A decade ago Latin American trade with China took off in response to booming Chinese demand for South American commodities. In order to feed Chinese industry and consumers, Chilean copper, Brazilian iron ore, Argentine soy beans, and Venezuelan oil all began flowing to China in increasingly high amounts and at increasingly high prices. China’s diplomats praised this take-off in trade as a prime example of China’s win-win, South-South engagement with the developing world. Despite some anxiety about a repeat of historical commodity boom and bust cycles, most government and business leaders in commodity-rich South American countries chose to ride the Chinese commodity “supercycle” for as long as possible. But with a slowing Chinese economy and new supplies hitting global markets, the commodity boom has come to an end with prices of iron ore, copper, soy, and most dramatically oil, dropping to their lowest levels since the financial crisis. In the near term, the end of the boom and the drop in commodity prices will largely benefit China while inflicting pain across swaths of Latin America, but it may also offer an opportunity to put Latin America-China relations on a more sustainable path for the long term.
The one country that most starkly represents the urgent need for a transformed Latin American commodity relationship with China is Venezuela. For their respective economies, the dramatic fall in global oil prices is a disaster for export-dependent Venezuela and a windfall for import-dependent China. But over the last 15 years the two countries have established a special oil-based relationship in which China has provided tens of billions of dollars in loans in return for long-term oil supplies. By establishing itself as Venezuela’s most important source of external financing, China now finds itself in the uncomfortable position where Venezuela’s deepening problems are also its own. With the price of oil falling by the day, Nicolas Maduro has just arrived in Beijing amidst rumors of a new multi-billion dollar round of Chinese loans-for-oil financing. For both China and Venezuela, such a deal would simply deepen the two countries’ already dysfunctional petroleum partnership with little prospect of helping resolve any of the fundamental problems in Venezuela’s economic and political system.

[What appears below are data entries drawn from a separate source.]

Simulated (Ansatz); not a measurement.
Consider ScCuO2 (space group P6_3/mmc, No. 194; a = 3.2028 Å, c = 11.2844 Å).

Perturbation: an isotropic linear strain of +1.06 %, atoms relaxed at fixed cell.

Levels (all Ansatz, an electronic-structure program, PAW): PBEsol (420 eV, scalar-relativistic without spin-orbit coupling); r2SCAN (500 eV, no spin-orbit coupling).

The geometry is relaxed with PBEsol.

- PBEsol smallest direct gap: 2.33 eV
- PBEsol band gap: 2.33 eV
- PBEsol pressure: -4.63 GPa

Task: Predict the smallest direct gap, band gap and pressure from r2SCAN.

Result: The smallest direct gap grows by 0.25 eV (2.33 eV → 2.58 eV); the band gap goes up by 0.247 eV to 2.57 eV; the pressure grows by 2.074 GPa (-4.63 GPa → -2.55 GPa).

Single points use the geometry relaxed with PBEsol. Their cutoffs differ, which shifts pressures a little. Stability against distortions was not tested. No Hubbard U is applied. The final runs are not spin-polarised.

For other Latin American economies, especially in the Southern Cone and in the Andes, that have also become more dependent on commodity exports to China, declining commodity prices present less of an existential threat than in Venezuela. Yet the same general dynamic will be at work: firms and governments in commodity-exporting countries will be forced to tighten their belts while Chinese firms will benefit. The end of the commodity boom may therefore bring heightened criticism of China from both business and political leaders in some of these commodity-rich South American countries while at the same time Chinese diplomats will be hard-pressed to continue to promote the benefits of South-South commercial ties. But such difficulties and challenges may also present an opening for seriously tackling a “beyond complementarity” agenda for Latin America-China ties that was first voiced by Dilma Rousseff when she came to office in 2011.
Indeed, this week’s CELAC-China Forum meetings in Beijing may be just the place to begin to tackle the question of how Latin America-China relations should develop in the wake of the commodity boom. Indeed, the boom has not completely turned to bust and commodity ties will certainly continue to form the bedrock of the commercial relationship. Yet the way that some Latin American commodity exporters have become dependent on the ups and downs of Chinese demand, not to mention the pressures of competition from Chinese manufactured imports, has revived long-standing anxieties and debates about development policies and models across the region. Again, Venezuela represents an extreme case of commodity dependence. The CELAC-China Forum may be as good a place as any for China and Venezuela’s neighbors to discuss how to support Venezuela on a less self-destructive path. Whether it wants to be or not, China is now in the unenviable position of being Venezuela’s primary source of external finance and it should be in China’s interest to help avert a complete chaotic breakdown there.
For the rest of Latin America, moving beyond complementarity will not be easy and the burden will largely be on the region’s businesses and government leaders to better understand and adjust to important changes taking place in China’s own development model. But those changes will open up opportunities for possible new forms of cooperation. On the economic front, as China seeks to create a more sustainable, consumer-led development path this should provide openings for creative Latin American firms to provide goods and services, beyond simple raw materials, to China’s burgeoning urban middle class. At the same time, China’s concerns about avoiding a “middle income trap” should create openings for dialogue with their Latin American counterparts to discuss common development challenges such as how middle-income countries can foster public-private partnerships for education and pension systems and deal with common concerns about corruption and environmental sustainability. If both sides can seize such opportunities then the end of the commodity boom may usher in a second decade of Latin America-China relations built on more solid foundations than the first.